The home office of Laurence "Laurie" Paddock
is filled with the memorabilia of genverations
of Boulder newspaper owners. (Photo by Amy
Brouillette) |
By Amy Brouillette
It is exactly as one might imagine a retired
newspaper editor's study would look: Rows
of bookshelves line the walls from floor
to ceiling, with stacks of papers and newspaper
clippings scattered across a large L-shaped
desk, his old nameplate from his days in
the newsroom amid the desktop clutter.
Side-by-side
on Laurence "Laurie" Paddock's
('50) study wall hang two hallmarks
to his life's work and family legacy. The
first is a framed front page from the Boulder
Daily Camera dated Aug. 17, 1992, with a
headline that reads "The End of An
Era," marking the day he stepped down
after 32 years as editor of the local daily
his family helped found a century earlier.
Next to it is an award Paddock received
in 2004 at the 60th anniversary of the Boulder
Historical Museum honoring his lifelong
part in preserving the city's history. The
award is named after Paddock's father, A.A. "Gov." Paddock
who helped found the Boulder Historical
Society in 1944.
Managing the vast collection of historical
documents, photographs and memorabilia amassed
by his family and now housed at the Boulder
Public Library's Carnegie Branch Library
for Local History and at the Boulder Historical
Museum is how Paddock, 76, spends much of
his retirement. His actual exit from the
paper lasted nearly a decade, as he stayed
on at the Camera as editor emeritus and
member of the paper's editorial board until
2001. His final retirement marked the first
time that the Paddock name would not grace
the masthead of the local daily since his
grandfather, Lucius Carver "L.C." Paddock,
helped start the paper in 1892.
The Paddock
tradition at the Camera goes three generations
deep. L.C. Paddock acted as the paper's
first editor and publisher until 1940, followed
by his son, A.A. Paddock, who took over
as editor until 1960 and as publisher until
his death in 1961. Laurie Paddock stepped
into the editor's seat in 1960 at age 33,
back when the Camera was a just a 16-page
evening paper printed with hot-metal type.
"So
much has changed since then," Paddock
said, sitting in his study at his home just below Chautauqua
Park, where he lives with his wife, Harriett. In his
three-decade tenure at the Camera, Paddock said he
witnessed the paper's transition from black-and-white
to color, from lead type to computer type, from an
evening paper to a morning print, and – many
say, regretfully – from family ownership to corporate.

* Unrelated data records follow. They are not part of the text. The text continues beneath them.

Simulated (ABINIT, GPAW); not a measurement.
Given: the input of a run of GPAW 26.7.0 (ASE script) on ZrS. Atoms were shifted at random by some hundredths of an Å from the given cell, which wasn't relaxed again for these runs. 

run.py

Even so, Paddock said the "nuts and bolts" of
journalism remain the same. "Reporters still go
out to cover the news, just like they always have."
In
1969, the Paddock family sold the paper to the Knight
newspaper chain, which a few years later merged with
Ridder. The sale was lamented by many locals and
Camera staffers, who worried that the paper's
changing of hands from the Paddock family
to a corporation signaled the end of the
Camera's beloved hometown connection. Paddock,
however, stayed on as editor, reporting
over the years to a series of executive
editors and maintaining the paper's link
to the community that many feared would
be lost.
"He set the baseline for Knight – you'd
better take care of my community or else," said
Barrie Hartman, executive editor at the Camera
from 1983 to 1991. Hartman said that over the years,
he developed a deep respect for Paddock inside
the newsroom and out – a respect that's only
grown.
"He represents a different breed of
newspaper editor," he said. "It's rare
these days to find an editor with such deep ties
to the community and such loyalty to one paper."
The
Camera came under new ownership again in 1997.
In a deal between E.W. Scripps and Knight-Ridder,
Knight-Ridder received The Monterey County
Herald and The San Luis Obispo Telegram-Tribune
in exchange for Boulder Publishing Inc. and
its two papers, the Daily Camera and the
Broomfield Enterprise.
A passion inherited from his father, Paddock
turned his focus to restoring the Camera's
archives and his family's growing collection
of Boulder memorabilia. In the 1920s, after
returning from combat in World War II, A.A.
Paddock began amassing items related to Boulder's
history, which he stored in an old building
behind the Camera headquarters at 11th and
Pearl streets.
The collection was moved several
times over the years and at one point was kept
at the old Safeway store, which is now Wild
Oats, at Broadway and Arapahoe Avenue. In 1959,
a fire destroyed some of the collection, including
a stash of musical instruments being stored
at a building on 20th and Pearl streets.
In
1964, the Paddocks tore down the old Camera
building on 11th and Pearl and built a new
one on the site, this time with a library
to safely store the ever-growing collection.
Today, much of Paddock's collection-management
duties involve transporting materials from
the Camera to Boulder Public Library's Carnegie
Branch Library for Local History, where the
photographs and documents can be properly stored
and archived. "That's
why I really got the Paddock award," he
joked. "It
was really just for transporting the material
across town."
Not true, says Laura Lee,
collections manager at the Boulder History
Museum. "If it weren't for
the Paddock family and for Laurie dedicating
their collection and their time to preserving
it, we simply wouldn't be what we are today," she
said. Lee works closely with Paddock, saying
that his influence goes far beyond just his
material contribution to the museum and to
Boulder's history. "He's just
a really special guy, and I feel truly fortunate
to work with him," she said.
That same
sentiment, echoed by nearly every one who
knows him, has earned Paddock an elder-statesman
status about town. Since retiring, he's racked
up a series of commendations for his community
work, including the Community Foundation's
Stan Black Award in 2000, honoring his role
in creating the city's Parks and Recreation
Department and, among a long list of accomplishments,
for successfully rallying citizens to save
Chautauqua Auditorium from demolition.
Last year, along with the nod from the Boulder
Historical Society, Paddock's name was entered
into Boulder's Business Hall of Fame. He's
an active member of Boulder's Rotary Club
and a board member at Frasier Meadows Manor,
a local retirement community – and,
above all, an avid CU Buff fan.
Meanwhile,
he said he remains a loyal reader and fan
of the daily paper his family helped create. "Every
once in a while, I'll even read the (Denver)
Post," he
said.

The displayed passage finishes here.